South Korean president Moon Jae-in will visit President Trump in the White House today, the latest step on his long and winding and still unfinished journey toward the goal on which he has bet his presidency: denuclearization and disarmament on the Korean peninsula.
As I’ve said before, parochial Americans, obsessed with the North Korean dictator Kim Jong-un and their own mercurial leader, Donald Trump, have failed to appreciate the South Korean president who is much more admirable than both of them.
That may be changing with a new article published The National Interest, a Washington foreign policy journal that depicts Moon as a “miracle” worker.
“Miracle” may be premature. Moon has powerful enemies lurking in Washington, namely Trump’s national security adviser John Bolton, who is seeking to control U.S. policy. But it is indisputable that Moon has taken on the mind bending task of coaxing these two inexperienced (and personally weird) leaders into a historic peace agreement. And he’s made more progress than anyone might have expected.
Moon’s mission in Washington this week, according to authors Harry Kazianias and Daniel DePetris.
It will be important for Moon to know if Bolton is truly just the voice of an administration trying to project an image of strength, or whether he is truly the man driving the administration’s negotiation strategy.
Moon will need to ask some hard questions, they say.

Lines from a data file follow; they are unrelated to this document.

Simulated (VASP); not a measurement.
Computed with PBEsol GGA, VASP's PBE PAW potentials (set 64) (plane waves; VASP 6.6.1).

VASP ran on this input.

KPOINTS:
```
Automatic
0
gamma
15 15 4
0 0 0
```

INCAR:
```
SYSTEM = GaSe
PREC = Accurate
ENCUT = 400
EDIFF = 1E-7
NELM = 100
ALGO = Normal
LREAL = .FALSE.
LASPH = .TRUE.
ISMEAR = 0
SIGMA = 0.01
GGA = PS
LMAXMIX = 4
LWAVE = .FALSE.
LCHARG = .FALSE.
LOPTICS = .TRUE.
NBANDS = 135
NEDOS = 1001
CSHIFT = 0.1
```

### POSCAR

He must know if Washington is truly serious about offering absolutely zero sanctions relief until full denuclearization—something that could take a decade or more to achieve—or if there is some middle ground that could be found. We would suspect that most in the administration—besides John Bolton—would be open to at least a small compromise on this issue.
And he will need to craft a compromise solution that can restart the talks that failed in Hanoi in February. He, not Trump, not Kim, is the key to peace on the Korean peninsula.